Fig. 2. Simulation carried out for an angle of incidence α=1 rad and a normalized field amplitude e ₀=3. The first and second frames show the orientation of the molecular director in the sample at τ=0.25, and τ=0.56; the third is the temporal behavior of the reorientation angle θ_c in the center of the sample. This case represents a complete cancel-lation effect induced by the competition of the two beams.

Fig. 3. Simulation carried out for α=0.2 rad, e ₀=3. The first and second frames show the orientation of the molecular director in the sample at τ=0.34, and τ=0.76; the third is the temporal behavior of the reorientation angle θ_c in the center of the sample. This case represents a critical reorientation effect due to the second light-induced Fréedericksz transition (LIFT II)

1. CAW (Competingly Acting Waves): The second beam competes with the first one and the final effect is a reorganization of the NLC director in such a way that the reorientation effect produced by the first beam is almost completely cancelled by the second one, as presented in Fig. 2;
2. LIFT II (Second Light Induced Fréedericksz Transition): above a given intensity threshold, the second beam adds its reorientational effect to the first one, thus causing a critical director reorientation (Fig. 3).

Fig. 4. The L ²-Norm of a cut in ξ of θ(ξ,ζ) at the center of the sample (ζ=1/2), as a function of the control parameters e ₀ and α, is presented as a measure of the director reorientation. The dark zone corresponds to a critical reorientation, the white one to a cancellation effect. The map refers to the case in which the second beam is switched on the sample well after the reorientation process induced by the first one has been completed.

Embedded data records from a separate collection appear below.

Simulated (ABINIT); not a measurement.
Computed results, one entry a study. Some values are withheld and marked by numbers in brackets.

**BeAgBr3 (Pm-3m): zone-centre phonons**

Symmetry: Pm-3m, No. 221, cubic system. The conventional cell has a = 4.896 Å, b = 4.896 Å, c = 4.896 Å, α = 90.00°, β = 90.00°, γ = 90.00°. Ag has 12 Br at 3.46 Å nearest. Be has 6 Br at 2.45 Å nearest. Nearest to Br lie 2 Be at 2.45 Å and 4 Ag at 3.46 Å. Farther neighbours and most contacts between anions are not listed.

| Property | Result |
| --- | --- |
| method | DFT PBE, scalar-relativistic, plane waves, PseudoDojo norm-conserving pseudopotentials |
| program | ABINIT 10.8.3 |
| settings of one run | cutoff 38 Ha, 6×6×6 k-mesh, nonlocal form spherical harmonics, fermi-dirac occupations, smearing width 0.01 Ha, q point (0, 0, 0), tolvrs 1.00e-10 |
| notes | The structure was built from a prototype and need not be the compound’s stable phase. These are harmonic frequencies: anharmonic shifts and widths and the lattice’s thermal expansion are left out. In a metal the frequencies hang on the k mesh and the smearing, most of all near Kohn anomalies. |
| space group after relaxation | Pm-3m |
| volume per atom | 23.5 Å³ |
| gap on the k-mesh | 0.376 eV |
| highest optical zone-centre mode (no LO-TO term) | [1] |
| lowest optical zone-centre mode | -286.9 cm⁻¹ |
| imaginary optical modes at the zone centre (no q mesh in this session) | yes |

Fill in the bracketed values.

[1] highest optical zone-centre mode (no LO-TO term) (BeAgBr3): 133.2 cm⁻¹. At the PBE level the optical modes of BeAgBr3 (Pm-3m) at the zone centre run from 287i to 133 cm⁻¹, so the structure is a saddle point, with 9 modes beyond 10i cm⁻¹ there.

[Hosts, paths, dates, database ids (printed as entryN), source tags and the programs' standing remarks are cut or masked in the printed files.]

Fig. 5. Equilibrium states in the case of equal impinging intensities; vectors e _1,2 represent the electric fields of light beams, n is the molecular director. (a) initial homeotropic state, or consequence of a complete cancellation effect. (b) complete planar reorientation.

In order to characterize effects of the field amplitude e ₀ and incidence angle α_j, we have evaluated the L ²-Norm of θ(ξ,1/2), defined as L ²[θ(ξ,1/2)]=[∫(θ(ξ,1/2))² dξ]^1/2. This quantity is ~ 0 if cancellation occurs, while it is different from zero in the case of critical reorientation. Results of this characterization are presented in Fig. 4: The critical reorientation occurs only for angles of incidence smaller than the critical value α_th≃0.8 rad, which is independent of the used liquid crystal, and is specific of the system geometry only. For equal intensities of the two beams, two equilibrium states exist, as shown in Fig. 5: At great incidence angles (α>0.78 rad, corresponding to small angles between field vectors e ₁ and e ₂, calculated as 2(π-α)) the can-cellation effect is favored; on the contrary, for small incidence angles (α<0.78 rad) a critical reorientation occurs. Furthermore, for values e ₀<2, the reorienting effect is well balanced by the elastic force; the maximum reorientation angle is small enough and the cancellation effect is in any case favored.

4. Experimental comparison

Theoretical predictions have been confirmed by experimental results obtained in the geometry illustrated in Fig. 6(b), which exploits a particular set of conditions: Average intensities of the two impinging beams are the same, whereas the two angles of incidence are equal and opposite. The scheme of the experimental setup is shown in Fig. 6(a). The continuous source is a diode-pumped solid-state laser (DPSS Ventus 532, by Laser Quantum), which emits light at λ=532 nm. The radiation is split into two beams of equal intensity by a beam splitter. Before reaching the sample, each beam crosses a half-wave plate followed by a polarizer, whose combined action enables varying the total power impinging on the sample; then each beam crosses a spherical lens (f=150 mm) mounted on a translation stage, which allows production of two equal spot sizes (~130 μm in diameter) on the sample. In this way, two equal light intensities impinge on it. The NLC (E7, byMerck) is sandwiched between two glass slabs and is homeotropically aligned. Suitable Mylar spacers ensure a uniform thickness (L=75 μm) of the cell, which is placed on a rotating xyz stage, needed to adjust two equal and opposite angles of incidence. Images after the sample are projected onto a white screen which enables observation of Self Phase Modulation (SPM) rings in the far-field zone, an effect widely investigated in the past [14

E. Santamato, G. Abbate, P. Maddalena, and A. Sasso, “Two beam mirrorless optical bistability in nematic liquid crystal film” Mol. Cryst. Liq. Cryst. 143,113–122 (1987). [CrossRef]

, 15

I.C. Khoo, “Theory of optically induced molecular reorientations and quantitative experiments on wave mixing and the self-focusing of light” Phys. Rev. A 25,1636–1644 (1982). [CrossRef]

, 16

F. Bloisi, L. Vicari, F. Simoni, G. Cipparrone, and C. Umeton, “Self-phase modulation in nematic liquid-crystal films: detailed measurements and theoretical calculations” J. Opt. Soc. Am. B 5,2462–2466 (1988). [CrossRef]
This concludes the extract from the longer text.